Representing Primitives

In this package, we need methods for representing points, edges, triangles, and boundaries. By default, we provide a simple interface for defining these primitives, typically treating these primitives as:

• Points: Vector{NTuple{2, Float64}} or Matrix{Float64}, where in the latter case points are defined by the columns of the matrix. Where mutability is needed, typically the former is preferred as an ElasticMatrix from ElasticMatrix.jl is needed if a matrix is used instead.
• Edges: Set{NTuple{2, Int}}.
• Triangles: Set{NTuple{3, Int}}.
• Boundaries: The recommended way to represent a boundary depends on the type, as described in the Representing Boundaries section. For a contiguous boundary, Vector{Int} is preferred; for a boundary with a single sectioned curve, Vector{Vector{Int}} is preferred; for a boundary with multiple disjoint sections, Vector{Vector{Vector{Int}}} is preferred.

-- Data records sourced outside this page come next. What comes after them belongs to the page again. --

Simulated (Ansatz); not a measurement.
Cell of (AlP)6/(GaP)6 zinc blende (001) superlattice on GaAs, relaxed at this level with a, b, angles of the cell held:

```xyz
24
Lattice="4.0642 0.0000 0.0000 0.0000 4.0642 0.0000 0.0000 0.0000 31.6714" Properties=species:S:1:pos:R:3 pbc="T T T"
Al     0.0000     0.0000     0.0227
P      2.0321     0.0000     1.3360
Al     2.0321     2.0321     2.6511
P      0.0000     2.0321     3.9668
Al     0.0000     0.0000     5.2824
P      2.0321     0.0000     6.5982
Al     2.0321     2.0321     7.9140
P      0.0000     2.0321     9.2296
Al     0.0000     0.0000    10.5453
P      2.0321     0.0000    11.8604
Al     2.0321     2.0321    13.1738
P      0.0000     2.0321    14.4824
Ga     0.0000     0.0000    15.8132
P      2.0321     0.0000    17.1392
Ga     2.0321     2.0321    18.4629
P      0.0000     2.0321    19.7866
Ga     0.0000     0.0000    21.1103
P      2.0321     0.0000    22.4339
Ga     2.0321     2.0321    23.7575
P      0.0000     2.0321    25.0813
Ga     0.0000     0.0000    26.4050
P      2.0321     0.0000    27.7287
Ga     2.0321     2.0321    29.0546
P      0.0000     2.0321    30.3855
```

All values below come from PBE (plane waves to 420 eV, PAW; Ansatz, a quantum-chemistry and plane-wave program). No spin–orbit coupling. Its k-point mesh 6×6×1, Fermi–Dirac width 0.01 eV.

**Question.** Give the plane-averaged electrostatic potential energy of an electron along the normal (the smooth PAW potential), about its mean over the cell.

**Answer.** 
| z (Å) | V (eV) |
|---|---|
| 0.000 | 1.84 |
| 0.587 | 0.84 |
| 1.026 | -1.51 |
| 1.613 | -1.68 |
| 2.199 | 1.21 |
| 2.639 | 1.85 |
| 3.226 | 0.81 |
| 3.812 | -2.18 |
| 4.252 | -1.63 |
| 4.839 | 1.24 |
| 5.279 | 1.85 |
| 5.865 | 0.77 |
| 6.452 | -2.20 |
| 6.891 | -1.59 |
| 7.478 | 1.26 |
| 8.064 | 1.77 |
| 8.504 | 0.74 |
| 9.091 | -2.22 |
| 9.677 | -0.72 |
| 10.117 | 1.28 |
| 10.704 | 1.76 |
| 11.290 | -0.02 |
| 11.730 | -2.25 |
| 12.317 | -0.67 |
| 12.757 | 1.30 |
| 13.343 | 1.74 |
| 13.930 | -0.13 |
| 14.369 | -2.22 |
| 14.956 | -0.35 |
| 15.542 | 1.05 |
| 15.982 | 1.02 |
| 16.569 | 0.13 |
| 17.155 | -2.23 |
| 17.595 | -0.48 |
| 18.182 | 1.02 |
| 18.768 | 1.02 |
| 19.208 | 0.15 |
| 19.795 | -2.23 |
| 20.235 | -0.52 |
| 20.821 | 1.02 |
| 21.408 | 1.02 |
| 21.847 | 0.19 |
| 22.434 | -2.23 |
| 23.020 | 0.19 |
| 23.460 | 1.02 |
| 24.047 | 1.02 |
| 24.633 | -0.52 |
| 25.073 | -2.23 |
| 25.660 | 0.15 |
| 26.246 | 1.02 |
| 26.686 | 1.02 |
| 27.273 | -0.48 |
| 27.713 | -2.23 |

For defining new methods, as discussed in this tutorial and this API reference, there are many methods that could be overloaded. When defining these methods, though, there are some important things to consider:

• Points are constantly being accessed via index, so a vector-like structure is recommended, and fixed-size tuples (like Tuple or a SVector from StaticArrays.jl) are recommended for individual points. For mutability, e.g. in the case of refinement or translating points with centroidal Voronoi tessellations, you of course want a mutable structure.
• Edges and triangles are never accessed via index, so a vector-like structure is not needed. Instead, these collections are always being used for finding specific objects and for deleting/pushing objects, so a set-like structure is highly recommended. For individual edges and triangles, fixed-size tuples of length 2 and 3, respectively, are recommended.
• Int is recommended to be used for vertices, like in an edge or a triangle, and for coordinates Float64 is highly recommended. As discussed in the Geometrical Predicates section, the use of Float64 is important for the robustness of the algorithms in this package - using Float32 is highly likely to lead to errors or infinite loops in the algorithms; as of v1.1.0, the use of AdaptiveKernel() predicate kernel makes issues from Float32 less likely.

Of course, how you implement the methods for your custom types comes down to what you need.

For using these methods inside triangulate, you need to specify all types other than the point used for points, as described in its docstring.